When Will Housing Hit a Bottom?

By: Anthony Smith

Have you wondered how much longer this real estate downturn can last? Or how much further real estate prices can decline due to the credit crisis? I have; but I could not find any hard data to support Wall Street speculation so I did my own research and what I found is we still may have a ways to go. I believe that the housing bottom, which is obviously inevitable, may be close but I do not believe we are there just yet and I have compiled the data to support this theory.

I began my research by going to the US Census Bureau and reviewing median home values from 1940-2000. I found that real estate from 1940-2000 has appreciated at roughly 6.4% per annum when unadjusted for inflation (2.3% per annum when adjusted for inflation) with the median home price in 2000 at $119,600. Then I took a look at the most recent median home value report issued by the National Association of Realtors. According to their website, the median home price when adjusted for inflation was $195,900 in February of 2008. Finally, I researched what the average annual inflation rate was from 2000 to February of 2008. According to InflationData.com, inflation has been approximately 2.8% per annum from 2000 to 2008. The aforementioned data has put in place the frame work to analyze the how much further real estate prices could decline during the credit crisis; and more importantly, how close we are to the housing bottom.

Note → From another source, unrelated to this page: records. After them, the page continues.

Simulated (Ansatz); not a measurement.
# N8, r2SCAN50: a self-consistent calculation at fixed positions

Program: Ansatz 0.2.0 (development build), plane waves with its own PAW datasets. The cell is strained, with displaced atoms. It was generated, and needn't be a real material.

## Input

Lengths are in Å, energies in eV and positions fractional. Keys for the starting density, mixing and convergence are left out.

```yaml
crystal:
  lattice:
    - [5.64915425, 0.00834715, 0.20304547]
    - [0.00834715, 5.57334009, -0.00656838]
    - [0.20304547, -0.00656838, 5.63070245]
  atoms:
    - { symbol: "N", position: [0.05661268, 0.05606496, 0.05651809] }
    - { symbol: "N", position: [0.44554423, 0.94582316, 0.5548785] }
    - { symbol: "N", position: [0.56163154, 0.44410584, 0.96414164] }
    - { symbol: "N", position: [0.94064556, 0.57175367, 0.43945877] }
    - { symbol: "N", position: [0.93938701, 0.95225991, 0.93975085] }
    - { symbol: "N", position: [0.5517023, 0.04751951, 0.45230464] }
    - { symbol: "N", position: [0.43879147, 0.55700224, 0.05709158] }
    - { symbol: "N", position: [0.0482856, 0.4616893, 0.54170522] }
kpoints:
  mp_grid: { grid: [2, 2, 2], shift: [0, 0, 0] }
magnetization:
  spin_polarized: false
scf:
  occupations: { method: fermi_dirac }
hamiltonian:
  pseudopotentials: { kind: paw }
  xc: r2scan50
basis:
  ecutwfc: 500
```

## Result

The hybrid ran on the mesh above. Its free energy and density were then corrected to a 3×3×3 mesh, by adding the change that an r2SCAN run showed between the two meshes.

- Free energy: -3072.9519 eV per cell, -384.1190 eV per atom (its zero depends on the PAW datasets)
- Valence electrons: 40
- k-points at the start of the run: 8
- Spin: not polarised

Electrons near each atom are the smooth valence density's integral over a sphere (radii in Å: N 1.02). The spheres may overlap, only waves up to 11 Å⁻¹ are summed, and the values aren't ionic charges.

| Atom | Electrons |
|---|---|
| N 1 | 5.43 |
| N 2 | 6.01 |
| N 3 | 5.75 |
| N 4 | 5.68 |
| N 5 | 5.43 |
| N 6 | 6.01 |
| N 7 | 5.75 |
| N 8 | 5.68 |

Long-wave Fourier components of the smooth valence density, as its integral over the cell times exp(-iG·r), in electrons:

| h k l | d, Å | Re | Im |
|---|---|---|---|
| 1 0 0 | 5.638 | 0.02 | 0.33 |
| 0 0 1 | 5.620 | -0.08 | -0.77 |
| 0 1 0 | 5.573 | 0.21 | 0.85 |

To determine where median home prices would be if they were to follow historical trends we have to take the annual appreciation when adjusted for inflation (2.3%) and add it to the average rate of inflation for the years 2000 through 2008 (2.8%). When we do this we get an annual growth rate of 5.1%. We then use the median home price in 2000 as our present value, 5.1% as our annual growth rate, and the current median home price as reported by the National Association of Realtors as our future value and calculate the number of years for this action to take place. This calculation equals approximately 10 years. One additional calculation would show that current median home prices should be roughly $178,000 to be in line with historic data.

So what does this mean?

There are a couple of ways to interpret the data. One could say that median home prices will remain at current levels for approximately two more years (2010). The other argument would suggest a further price decline of at least 8.7% before we come close to a housing bottom. Either way you look at it, we have experienced 10 years of appreciation in 8 years...using current facts and figures. I am of the mindset that prices will continue to decline throughout the short term for the following reasons:

*The current credit crisis is making it difficult for potential borrowers to obtain financing to purchase a house
*Buyers are sitting on the sideline waiting for housing prices to decline further before they buy...which in itself is causing prices to decline further
*Buyers are sitting on the sideline waiting for interest rates to decline further before they buy....which again is causing prices to decline further
*We have a number of foreclosures and bank-owned properties flooding the market which is increasing the supply of homes for sale while demand sits on the sideline
*Consumers spending reports show that consumers are putting off large purchases until the market as a whole show signs of improvement

In conclusion, I find it most notable to mention that Historic Housing Vacancies and Homeownership according to the US Census Bureau is actually in line today relative to the historic norm. Interestingly though, there is speculation that the supply of homes in the US is exceeding the need for housing when the data would suggest otherwise. The reason for the decline in housing prices is due to a substantial increase in houses for sale and a drop in demand for buying coupled with recent speculative prices and sloppy underwriting.....obviously. Warren Buffet has said that the markets tend to overshoot in both directions. This could suggest even greater than 8.7% pricing declines before a housing bottom. However, when taking into considering the current state of the market, current mortgage rates and motivated sellers, the data would suggest that 2008 just may be the best year since the US Census Bureau began compiling housing data to purchase real estate.